Show HN: Faking SIMD to Search and Sort Strings 5x Faster (ashvardanian.com)

29 points by ashvardanian ↗ HN
I want to share a really dumb, but very practical project I have packaged this summer, to perform operations on strings much faster. I was using Python to work with a multi-terabyte newline-delimited file. Reading, splitting, and shuffling it was a nightmare. So, I wrapped a trivial hardware-friendly heuristic I've been using for the last few years into a CPython library.

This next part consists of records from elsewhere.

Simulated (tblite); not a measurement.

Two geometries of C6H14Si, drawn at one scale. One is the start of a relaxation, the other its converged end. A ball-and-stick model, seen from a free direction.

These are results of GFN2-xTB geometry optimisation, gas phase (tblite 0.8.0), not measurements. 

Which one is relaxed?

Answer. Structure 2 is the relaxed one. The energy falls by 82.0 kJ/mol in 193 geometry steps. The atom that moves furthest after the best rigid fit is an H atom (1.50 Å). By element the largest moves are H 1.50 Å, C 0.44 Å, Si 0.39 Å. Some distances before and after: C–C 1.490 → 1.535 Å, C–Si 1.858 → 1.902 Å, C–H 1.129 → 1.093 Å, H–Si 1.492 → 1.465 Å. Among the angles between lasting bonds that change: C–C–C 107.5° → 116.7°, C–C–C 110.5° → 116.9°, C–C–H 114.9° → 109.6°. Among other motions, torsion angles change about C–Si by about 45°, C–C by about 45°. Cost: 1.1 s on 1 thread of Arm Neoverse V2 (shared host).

The part I enjoyed the most is implementing SIMD behavior without SIMD instructions... Using 64-bit words to work at 8-bit granularity. Unlike conventional SIMD, the code would remain the same for ~~almost~~ any hardware. Let this library be a reminder of how awesome bit-level hacks are! Feel free to use it when working with CommonCrawl or any other sizeable textual dataset.

5 comments

[ 3.5 ms ] story [ 26.6 ms ] thread
I took a look at Stringzilla (https://github.com/ashvardanian/stringzilla), and in addition to the impressive benchmarks, the API looks pretty straightforward. It's a new star in my collection!

Thanks for open-sourcing this project!

Thank you too! Once I have time to implement rsplit/rfind and similar reverse functions, it should be a drop-in replacement for the Python string.
Cool library. This sounds like SWAR (simd within a register). I’ve seen these techniques give a nice speed up especially when SIMD isn’t available or a pain (eg in Java pre-Panama).

One random sample:

https://lemire.me/blog/2022/01/21/swar-explained-parsing-eig...

Yes SWAR - even hardware supported is called SWAR though?

https://en.wikipedia.org/wiki/SWAR

We used this as far back as the eighties on 68000 machines you could do 8 bit SWAR with the 32 bit registers!